As it happens, I stopped by the Guardian yesterday while its editor, Alan Rusbridger, was working on this editorial (British papers call editorials “leaders.”). More than most responses to Tony Blair’s sharp-edged speech yesterday, it reflects the reality that the prime minister made some good points amid his brazen hypocrisy.

The Blair speech comes on the heels of a gigantic scandal involving his government. As the Guardian and BBC have led the way in reporting (Guardian, BBC coverage), BAE, the British aerospace giant that makes fighter planes, has made huge payments to a Saudi prince — apparently with government approval if not overt complicity. If this journalism is not an example of the finest traditions of the craft, nothing is, and it’s plainly a disaster for Blair and his cronies.

I’d disagree with the Guardian on one point, though — the newspaper’s rather mild response to Blair’s chilling, if carefully worded, pitch for more government control of journalism. Media control is an authoritarian’s favored tool. The police-state tendencies of governments worldwide, which are especially worrisome here in the nation that gave birth to the Magna Carta, don’t need any further assistance.

4 Comments on “Blair on Media, Media on Blair”

  1. #1 Simon Dickson
    on Jun 13th, 2007 at 5:45 am

    Dan, having read the speech several times now, I don’t see any reference in Blair’s words to ‘more government control’. His comments regarding ‘the regulatory framework’ seem (to me) to consider the blurring of distinctions between media, and considering the appropriate body in the UK context to oversee them.
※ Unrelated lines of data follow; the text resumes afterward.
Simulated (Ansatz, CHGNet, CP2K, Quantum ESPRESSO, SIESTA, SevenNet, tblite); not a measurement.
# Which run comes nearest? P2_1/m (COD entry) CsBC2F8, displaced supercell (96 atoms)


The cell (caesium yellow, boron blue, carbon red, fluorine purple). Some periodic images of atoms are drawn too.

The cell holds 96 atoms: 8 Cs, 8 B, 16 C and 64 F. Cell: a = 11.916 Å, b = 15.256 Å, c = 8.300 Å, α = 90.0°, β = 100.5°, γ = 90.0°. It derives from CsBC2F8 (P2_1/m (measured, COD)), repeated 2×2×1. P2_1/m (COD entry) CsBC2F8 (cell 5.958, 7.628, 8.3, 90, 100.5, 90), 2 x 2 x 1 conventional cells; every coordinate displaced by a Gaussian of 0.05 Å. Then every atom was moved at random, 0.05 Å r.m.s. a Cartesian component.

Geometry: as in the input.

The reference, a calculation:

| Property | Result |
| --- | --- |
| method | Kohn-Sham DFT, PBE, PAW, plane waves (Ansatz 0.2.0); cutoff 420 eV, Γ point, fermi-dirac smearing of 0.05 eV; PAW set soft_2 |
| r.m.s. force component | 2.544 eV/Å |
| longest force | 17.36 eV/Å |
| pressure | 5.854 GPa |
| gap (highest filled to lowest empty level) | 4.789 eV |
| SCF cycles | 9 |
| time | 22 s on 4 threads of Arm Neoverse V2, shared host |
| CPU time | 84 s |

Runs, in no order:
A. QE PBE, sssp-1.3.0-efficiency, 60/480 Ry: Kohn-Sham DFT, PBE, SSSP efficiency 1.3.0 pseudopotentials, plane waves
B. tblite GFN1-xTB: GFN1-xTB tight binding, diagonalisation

    His main point seems to be whether the newspapers should be treated specially, by having their own Press Complaints Commission, when all other media are part of the Ofcom remit. It becomes ever more ludicrous as the newspapers move into websites, podcasts, audio, etc etc.

  2. #2 Dan Gillmor
    on Jun 13th, 2007 at 6:59 am

    Simon, I hope you’re right. But I interpreted those words in the context of his wish for fixes of the problems he identifies.

  3. #3 Neil Harding
    on Jun 13th, 2007 at 3:51 pm

    The big question is; if we accept that much of what Blair said is right (regardless of whether he was suggesting regulation), how do we go about correcting the problem?

    This is not about suppressing a free media, it is about making it truly free. How can we say a press controlled by a few overseas media moguls (largely exempt from tax) is truly free? Do people think that a media reliant on advertising is free to criticise its advertisers? – mostly big business (this is one reason publicly funded media (like the BBC) is such an important part of the media mix.

    Freedom is not about unbridled capitalism, as the 1930s demonstrated (yet the Right have managed to equate freedom with laissez faire in our minds). There is little freedom in a system that distorts so obviously. Inequality of power – like wealth and income inequality matters – and the media is inextricably linked with power – as Blair suggests – it is essential for a proper functioning democracy that the media is not only free but balanced. It is the media that helps hold governments to account on a daily basis between elections but to be truly free. it ironically needs some regulation. Just as business will ignore health and safety, environmental concerns and workers rights without government regulation – the media will ignore accuracy and quality. We do need regulation – but it is nothing to do with suppressing the freedom of the press – on the contrary it will enhance it.

  4. #4 Dan Gillmor
    on Jun 14th, 2007 at 12:17 am

    Any regulation of speech will, by definition, reduce freedom of speech.

    We correct the problem by helping people understand the value of better speech.